7th (2/15/26): The Spice of Life
- ING: ImagineNewGreatness
- 21 hours ago
- 2 min read

Expectation, Contrast, and the Complexity of Experience
This week began most ordinarily — a conversation with friends around food. We started talking about spice, how spice transforms cuisine, how one small ingredient can completely shift a dish from bland to brilliant.
And then it struck me.
We often say, “Variety is the spice of life.” But what does that truly mean?
Spices are not all or nothing. They are layered. Subtle or bold. Sweet, savory, smoky, bitter, fiery. Some combinations delight us. Others surprise us. A flavor can be unexpected — even jarring — and yet it expands our palate.
Life is no different.
Life Is Not All or Nothing
We tend to expect people, situations, and even ourselves to remain consistent — mostly sweet, mostly stable, mostly predictable. And when we experience another “flavor” — anger, disappointment, contradiction, vulnerability — we become confused. Sometimes even shocked. But perhaps the shock comes not from the experience itself, but from our expectation that things should remain singular. Kahlil Gibran (1923) reminds us: “The deeper that sorrow carves into your being, the more joy you can contain” (p. 29). Joy and sorrow. Sweet and heat. Comfort and discomfort. They coexist. They deepen one another.
When the Flavor Changes
When someone reveals a side of themselves we did not expect, it can alter our future connection with them. The experience leaves an imprint. It changes the “taste” of the relationship. Yet perhaps this is not betrayal of what was, but expansion of what is.
Alan Watts (1951) wrote: “The only way to make sense out of change is to plunge into it, move with it, and join the dance” (p. 43).
Spice demands adjustment. A strong seasoning cannot be undone — only integrated. So we adjust our palate. We grow more aware. More discerning.
The Full Experience
Helen Keller (1903) said: “Life is either a daring adventure or nothing at all” (p. 109).
Adventure implies unpredictability. It implies contrast. It implies risk.
If life were only sweet, we would not recognize sweetness. If it were only calm, we would not appreciate peace. It is the variation — the spice — that shapes our awareness.

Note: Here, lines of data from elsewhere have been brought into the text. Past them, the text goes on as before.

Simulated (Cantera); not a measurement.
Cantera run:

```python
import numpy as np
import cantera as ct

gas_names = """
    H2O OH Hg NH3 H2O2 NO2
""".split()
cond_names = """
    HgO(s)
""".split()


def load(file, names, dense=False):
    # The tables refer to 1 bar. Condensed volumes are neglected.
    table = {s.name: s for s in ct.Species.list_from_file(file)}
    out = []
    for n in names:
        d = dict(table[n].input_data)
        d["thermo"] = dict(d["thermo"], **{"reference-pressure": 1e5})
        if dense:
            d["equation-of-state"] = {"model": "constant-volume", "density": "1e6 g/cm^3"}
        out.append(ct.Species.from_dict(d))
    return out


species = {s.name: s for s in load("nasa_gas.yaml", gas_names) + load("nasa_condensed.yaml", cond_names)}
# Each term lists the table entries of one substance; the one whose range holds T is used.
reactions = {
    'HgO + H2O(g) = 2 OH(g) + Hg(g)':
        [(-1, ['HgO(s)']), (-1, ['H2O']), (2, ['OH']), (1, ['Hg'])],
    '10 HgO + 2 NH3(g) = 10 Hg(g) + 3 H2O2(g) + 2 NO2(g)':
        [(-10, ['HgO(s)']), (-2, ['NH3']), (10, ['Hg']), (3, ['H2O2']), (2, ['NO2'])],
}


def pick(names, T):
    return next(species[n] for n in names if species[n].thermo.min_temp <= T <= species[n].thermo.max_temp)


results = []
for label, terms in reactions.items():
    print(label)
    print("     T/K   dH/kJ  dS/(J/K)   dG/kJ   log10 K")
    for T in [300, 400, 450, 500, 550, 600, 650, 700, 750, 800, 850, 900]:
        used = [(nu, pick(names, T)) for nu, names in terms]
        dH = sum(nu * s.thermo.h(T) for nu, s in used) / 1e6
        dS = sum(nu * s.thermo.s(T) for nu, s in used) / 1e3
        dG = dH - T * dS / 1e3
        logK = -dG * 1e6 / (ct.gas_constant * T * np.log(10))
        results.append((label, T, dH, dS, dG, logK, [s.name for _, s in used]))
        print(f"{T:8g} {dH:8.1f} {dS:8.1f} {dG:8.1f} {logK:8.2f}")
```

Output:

Perhaps the confusion we feel when something shifts is simply our palate adjusting to complexity.
This Week, I affirm: “I embrace the full flavor of life. I release rigid expectations and allow experience to deepen my understanding.”
Life is layered. So are we.
And maybe that is the point.
Reflection Prompts for You:
Where have you been expecting life to be only one “flavor”?
What unexpected experience has shifted your perception recently?
How can contrast expand rather than threaten your connections?
References
Gibran, K. (1923). The prophet. Alfred A. Knopf.
Keller, H. (1903). The story of my life. Doubleday, Page & Company.
Watts, A. (1951). The wisdom of insecurity: A message for an age of anxiety. Pantheon Books.